Q: Can we have a rule that says employees who submit their time card late will be paid late?
A: It’s no secret that late timesheets can cause headaches for employers. Ultimately though, it is the employer's responsibility under federal and state law to pay employees on the established payday for hours that were worked, regardless of whether or not a complete timesheet was submitted. There is no exception to this law that allows an employer to delay payment or deduct from pay until the next payday. Punitive responses, such as wage reduction, fines, or delayed pay, are likely to create issues with both federal wage and hour compliance and state wage payment regulations.
When you don't have a completed timesheet, you can comply with the law by paying all of the wages that you reasonably know are due. Work with the employee’s manager to determine this. If an employee notifies you of underpayment once they receive their paycheck, issue a payment for the correction immediately.
To address late timesheet submissions, we recommend employers use training, discipline, counseling, or other creative methods.

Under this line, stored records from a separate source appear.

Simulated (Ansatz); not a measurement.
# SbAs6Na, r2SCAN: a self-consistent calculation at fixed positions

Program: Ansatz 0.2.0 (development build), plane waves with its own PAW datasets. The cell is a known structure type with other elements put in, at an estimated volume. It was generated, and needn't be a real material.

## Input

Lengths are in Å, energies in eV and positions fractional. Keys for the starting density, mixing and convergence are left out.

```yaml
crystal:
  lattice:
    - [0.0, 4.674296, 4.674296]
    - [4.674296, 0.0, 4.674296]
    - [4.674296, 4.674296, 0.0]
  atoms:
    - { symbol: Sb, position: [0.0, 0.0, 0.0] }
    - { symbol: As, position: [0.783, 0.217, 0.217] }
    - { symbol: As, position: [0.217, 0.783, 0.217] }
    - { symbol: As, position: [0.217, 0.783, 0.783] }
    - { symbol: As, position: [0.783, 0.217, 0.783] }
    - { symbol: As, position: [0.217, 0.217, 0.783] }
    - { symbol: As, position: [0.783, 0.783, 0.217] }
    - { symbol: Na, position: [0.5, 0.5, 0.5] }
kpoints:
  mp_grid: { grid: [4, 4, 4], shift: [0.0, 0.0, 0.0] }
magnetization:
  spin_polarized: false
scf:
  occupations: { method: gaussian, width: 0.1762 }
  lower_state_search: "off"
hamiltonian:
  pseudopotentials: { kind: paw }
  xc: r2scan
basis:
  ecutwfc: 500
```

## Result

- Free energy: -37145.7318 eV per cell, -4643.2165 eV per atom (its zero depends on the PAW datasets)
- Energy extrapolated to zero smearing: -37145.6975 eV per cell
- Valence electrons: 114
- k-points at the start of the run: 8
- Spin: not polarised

An employee who turns in timesheets late should be counseled and written up as often as it occurs to correct the problem—with warnings for future failure to comply. For example, the warning may state that continued failure to comply will result in additional discipline, up to and including termination. If an employee consistently fails to follow your timekeeping policies, termination may be appropriate.
On a company-wide level, reminders from managers can help, as can alerts from programs like Outlook. Creative incentives or deterrents may also be an option. For example, some companies have incentives like good timesheet submission awards or disincentives like the loss of a perk.